Blog Post

19th Apr 2021

We work with a careful selection of hardy northern breeds to supply our business with the best beef our land can produce.

Our beef herd is made up of around 170 cattle from hardy traditional breeds that do well on our wet and hilly pastures. We buy young stock from farmers in the North of England and Scottish borders whom we know and trust.

Blue Greys are particularly well suited to our moorlands. These mottled grey and polled (hornless) animals were first bred in the 19th century in Northern England and the Scottish Borders using a Galloway cow and Whitebred Shorthorn bull (also known as a Cumberland White).

The compact red-brown beasts that graze beside them are Luings (pronounced ‘lings’), a cross between Highland cattle and Beef Shorthorns first bred in the Inner Hebrides in the 1940s.
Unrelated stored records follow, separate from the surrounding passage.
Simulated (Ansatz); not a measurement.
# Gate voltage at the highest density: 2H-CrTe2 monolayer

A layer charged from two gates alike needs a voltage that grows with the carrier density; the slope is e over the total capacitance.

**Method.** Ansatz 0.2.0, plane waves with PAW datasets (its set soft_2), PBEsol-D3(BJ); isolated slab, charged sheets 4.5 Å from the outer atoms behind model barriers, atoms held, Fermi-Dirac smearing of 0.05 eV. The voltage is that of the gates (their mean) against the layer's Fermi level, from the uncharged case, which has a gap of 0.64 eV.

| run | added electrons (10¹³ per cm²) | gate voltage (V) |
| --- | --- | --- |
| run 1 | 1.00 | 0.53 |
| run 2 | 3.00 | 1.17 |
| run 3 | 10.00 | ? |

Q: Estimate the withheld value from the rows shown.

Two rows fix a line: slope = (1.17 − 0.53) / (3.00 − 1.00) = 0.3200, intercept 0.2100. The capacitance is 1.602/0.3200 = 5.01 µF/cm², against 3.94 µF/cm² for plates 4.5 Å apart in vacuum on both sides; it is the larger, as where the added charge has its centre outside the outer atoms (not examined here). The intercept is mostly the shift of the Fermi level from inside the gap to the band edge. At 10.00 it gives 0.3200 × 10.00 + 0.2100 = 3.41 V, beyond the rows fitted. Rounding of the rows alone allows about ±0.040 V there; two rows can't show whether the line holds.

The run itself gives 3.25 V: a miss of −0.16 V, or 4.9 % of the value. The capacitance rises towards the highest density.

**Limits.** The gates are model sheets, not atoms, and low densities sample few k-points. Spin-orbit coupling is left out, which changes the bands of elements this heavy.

As much as our cattle are suited to the outdoor life while there is grass to eat, we bring them indoors during winter when the grass quality decreases and the wet, cold weather means they would damage our fields. Here we feed them on silage (fermented grass) that we cut during the summer, supplemented with cereals.

At the end of their lives, our Farm Manager Bob Day or Head of Butchery David Morland takes our cattle to one of two family-owned Cumbrian abattoirs within a 40-mile radius of the Farm. During these short journeys in the care of people they know and trust, our animals are treated with dignity.